Processing Input Files

A description of how Cantera processes input files, to help with debugging any errors that occur.

Cantera Input Files

A Two-step Process

From the point of view of the user, it appears that a Cantera application that imports a phase definition reads the input file, and uses the information there to construct the object representing the phase or interface in the application. While this is the net effect, it is actually a two-step process. When a constructor like Solution is called to import a phase definition from a file, a preprocessor runs automatically to read the input file and create a string that contains the same information but in an XML-based format called CTML. After the preprocessor finishes, Cantera imports the phase definition from this CTML data.

Two File Formats

Why two file formats? There are several reasons. XML is a widely-used standard for data files, and it is designed to be relatively easy to parse. This makes it possible for other applications to use Cantera CTML data files, without requiring the substantial chemical knowledge that would be required to use .cti files. For example, web services (small applications that run remotely over a network) are often designed to accept XML input data over the network, perform a calculation, and send the output in XML back across the network. Supporting an XML-based data file format facilitates using Cantera in web services or other network computing applications.

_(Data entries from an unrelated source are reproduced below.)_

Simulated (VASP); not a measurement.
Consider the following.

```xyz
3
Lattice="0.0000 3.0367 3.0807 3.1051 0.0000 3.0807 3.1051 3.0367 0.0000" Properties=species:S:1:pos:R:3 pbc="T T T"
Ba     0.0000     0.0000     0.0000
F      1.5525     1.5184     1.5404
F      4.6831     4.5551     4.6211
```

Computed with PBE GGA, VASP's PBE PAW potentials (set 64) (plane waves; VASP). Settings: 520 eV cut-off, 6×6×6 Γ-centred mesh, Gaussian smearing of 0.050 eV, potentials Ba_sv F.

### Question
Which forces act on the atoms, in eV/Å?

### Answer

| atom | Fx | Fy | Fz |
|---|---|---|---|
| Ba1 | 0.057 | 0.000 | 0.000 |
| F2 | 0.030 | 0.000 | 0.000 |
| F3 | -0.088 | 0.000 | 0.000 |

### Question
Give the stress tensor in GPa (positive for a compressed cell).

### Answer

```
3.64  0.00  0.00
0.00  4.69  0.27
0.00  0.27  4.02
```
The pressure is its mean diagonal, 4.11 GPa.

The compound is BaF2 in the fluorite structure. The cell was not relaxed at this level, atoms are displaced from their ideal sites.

The difference between the high-level description in a .cti input file and the lower-level description in the CTML file may be illustrated by how reactions are handled. In the input file, the reaction stoichiometry and its reversibility or irreversibility are determined from the reaction equation. For example:

O + HCCO <=> H + 2 CO

specifies a reversible reaction between an oxygen atom and the ketenyl radical HCCO to produce one hydrogen atom and two carbon monoxide molecules. If <=> were replaced with =>, then it would specify that the reaction should be treated as irreversible.

Of course, this convention is not spelled out in the input file - the parser simply has to know it, and has to also know that a “reactant” appears on the left side of the equation, a “product” on the right, that the optional number in front of a species name is its stoichiometric coefficient (but if missing the value is one), etc. The preprocessor does know all this, but we cannot expect the same level of knowledge of chemical conventions by a generic XML parser.

Therefore, in the CTML file, reactions are explicitly specified to be reversible or irreversible, and the reactants and products are explicitly listed with their stoichiometric coefficients. The XML file is, in a sense, a “dumbed-down” version of the input file, spelling out explicitly things that are only implied in the input file syntax, so that “dumb” (i.e., easy to write) parsers can be used to read the data with minimal risk of misinterpretation.

The reaction definition:

reaction("O + HCCO <=> H + 2 CO", [1.00000E+14, 0, 0])

in the input file is translated by the preprocessor to the following CTML text:

<reaction id="0028" reversible="yes">
  <equation>O + HCCO [=] H + 2 CO</equation>
  <rateCoeff>
     <Arrhenius>
       <A units="cm3/mol/s"> 1.000000E+14</A>
       <b>0</b>
       <E units="cal/mol">0.000000</E>
     </Arrhenius>
  </rateCoeff>
  <reactants>HCCO:1 O:1</reactants>
  <products>H:1 CO:2</products>
</reaction>

The CTML version is much more verbose, and would be much more tedious to write by hand, but is much easier to parse, particularly since it is not necessary to write a custom parser—virtually any standard XML parser, of which there are many, can be used to read the CTML data.

So, in general, files that are easy for knowledgeable users (you) to write are more difficult for machines to parse, because they make use of high-level application-specific knowledge and conventions to simplify the notation. Conversely, files that are designed to be easily parsed are tedious to write because so much has to be spelled out explicitly. A natural solution is to use two formats, one designed for writing by humans, the other for reading by machines, and provide a preprocessor to convert the human-friendly format to the machine-friendly one.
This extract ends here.